Sampling error when using complex tensor function as distribution parameter


#1

I have hit a wall trying to construct a particular model, and I wanted to ask for some help troubleshooting this. I am making a model which calculates probabilities from a normal CDF with mean/sd that are PyMC3 distributions. I transform those probabilities and try to use those as the parameters for an output distribution. Whenever I try to sample from that distribution I quickly receive the “ValueError: Mass matrix contains zeros on the diagonal.” error.

I simplified the model down as far as I could while still getting this error. I can sample through my function and generate what looks to be perfectly fine samples of the u/“spprop2” variable, but as soon as I try to use that as a parameter for a subsequent distribution this error occurs. Most of the hits for this error seem to be about overflows resulting from extreme priors. I don’t have any observedRVs in my model at this point, and everything up to the K distribution behaves like I would expect and the samples of u look perfectly fine and don’t seem like they would cause any overflows.

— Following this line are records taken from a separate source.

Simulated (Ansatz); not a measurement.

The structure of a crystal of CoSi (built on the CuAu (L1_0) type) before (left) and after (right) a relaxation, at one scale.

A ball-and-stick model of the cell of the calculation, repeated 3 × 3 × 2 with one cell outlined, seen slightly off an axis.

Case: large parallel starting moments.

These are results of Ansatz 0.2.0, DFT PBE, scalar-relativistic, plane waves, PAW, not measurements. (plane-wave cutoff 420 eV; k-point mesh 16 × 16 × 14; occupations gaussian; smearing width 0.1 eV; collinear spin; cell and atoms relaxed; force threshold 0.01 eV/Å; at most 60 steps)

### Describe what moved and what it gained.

I would appreciate any feedback on this and ideas about how to resolve this error.


#2

gates = np.log10(np.array([0, 500, 3000, 7000, np.inf])) contains -inf and inf, would that be the problem?


#3

Removing those does resolve this issue, although I’m not sure why. The function f() does what I was hoping it would with infinite input there. The inf values in gates should disappear outside of the f() function, as they act to allow calculating a probability for all four splits of the input normal distributions across the entire real number range (the erf() handles them appropriately). If I make the values into very small and large numbers (even finfo(float64).eps and finfo(float64).max) it fixes this issue, so that is good.

Ultimately, I am not sure why this fixed the problem because the f() function is returning identical values, I’ll chalk it up to some Theano thing. Thank you for the pointer.


#4

Altought the function is returning same value, it can make a difference as it’s trying to take gradient of the function also. If some intermediate steps have inf I imagine it would give an error for NUTS (no error for theano necessary).